This work is to build a machine learning system to categorise one of the UCI digit tasks. You should develop the system on your own from scratch. You should then run a two-fold test, and report your results.
The data is from the University of California at Irvine's Machine Learning Repository. It's the Optical Recognition of Handwritten Digits Data Set. This gives you two data sets, training set and a test set. I've converted them to two data sets data set 1 , and data set 2 that should be used by your system.
You should write all of your code. If you use an existing algorithm, you should reference that algorithm in your code and in your report. The code should be written in Java, and should run in the lab from eclipse.
|20||Quality of Code|
|20||Quality of Algorithm|
|20||Quality of Results|
You should write a brief (1-2 page) report on your system. This should describe the algorithm you used, and why you chose this algorithm. It should also show the results of a two fold test using the provided data; a brief discussion of data usage would be useful.
Quality of code and algorithm are important for good marks. The code should be well commented and structured. Selection of a good algorithm is also important. Simple algorithms may be effective, but a relatively complex algorithm may get you more points just for effort.

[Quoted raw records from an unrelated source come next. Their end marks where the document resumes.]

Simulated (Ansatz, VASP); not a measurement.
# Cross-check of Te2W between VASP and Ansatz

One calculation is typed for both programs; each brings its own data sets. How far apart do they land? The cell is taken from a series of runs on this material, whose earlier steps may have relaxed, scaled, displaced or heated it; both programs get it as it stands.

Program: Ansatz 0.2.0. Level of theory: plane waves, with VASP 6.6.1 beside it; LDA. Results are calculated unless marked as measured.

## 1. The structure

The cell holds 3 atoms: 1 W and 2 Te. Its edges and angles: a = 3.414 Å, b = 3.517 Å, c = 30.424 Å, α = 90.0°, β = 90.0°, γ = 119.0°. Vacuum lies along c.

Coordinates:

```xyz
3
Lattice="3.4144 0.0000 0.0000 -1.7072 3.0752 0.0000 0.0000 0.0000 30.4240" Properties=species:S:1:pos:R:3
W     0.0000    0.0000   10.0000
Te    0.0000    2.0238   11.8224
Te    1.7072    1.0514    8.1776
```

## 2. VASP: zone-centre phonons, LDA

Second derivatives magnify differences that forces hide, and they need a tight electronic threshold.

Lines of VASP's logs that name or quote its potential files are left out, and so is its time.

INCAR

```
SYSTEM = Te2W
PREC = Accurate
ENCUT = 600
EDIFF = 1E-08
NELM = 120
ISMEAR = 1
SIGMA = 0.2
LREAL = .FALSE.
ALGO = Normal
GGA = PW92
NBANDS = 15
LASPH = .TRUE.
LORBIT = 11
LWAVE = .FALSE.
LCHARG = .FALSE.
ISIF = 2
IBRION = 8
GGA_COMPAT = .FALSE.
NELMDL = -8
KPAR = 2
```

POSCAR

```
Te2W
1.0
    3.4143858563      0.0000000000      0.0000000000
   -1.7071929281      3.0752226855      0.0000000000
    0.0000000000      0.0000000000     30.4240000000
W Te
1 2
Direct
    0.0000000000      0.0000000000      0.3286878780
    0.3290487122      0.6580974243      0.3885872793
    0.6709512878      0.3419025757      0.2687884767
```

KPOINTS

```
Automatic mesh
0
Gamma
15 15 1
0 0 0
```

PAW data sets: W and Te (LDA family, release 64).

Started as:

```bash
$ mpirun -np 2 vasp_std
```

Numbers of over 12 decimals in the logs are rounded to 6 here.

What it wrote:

Finally, the quality of the results do matter. To get reasonable marks you need to surpass the baseline reported on the UCI website. This is not a competition between students, but discussing performance with your colleagues will be useful.
Note for scraping by: the base line reported on UCI website is nearest neighbor using Euclidean distance. You should be able to implement this quite easily (and might want to start with this). This should be enough to pass (10 report, 20 running, 10 code, and 5 results).
Please submit the code, the mark sheet, and analysis to the coursework 2 folder of CST 3170 on myunihub. You are also welcome to email a copy to the tutor.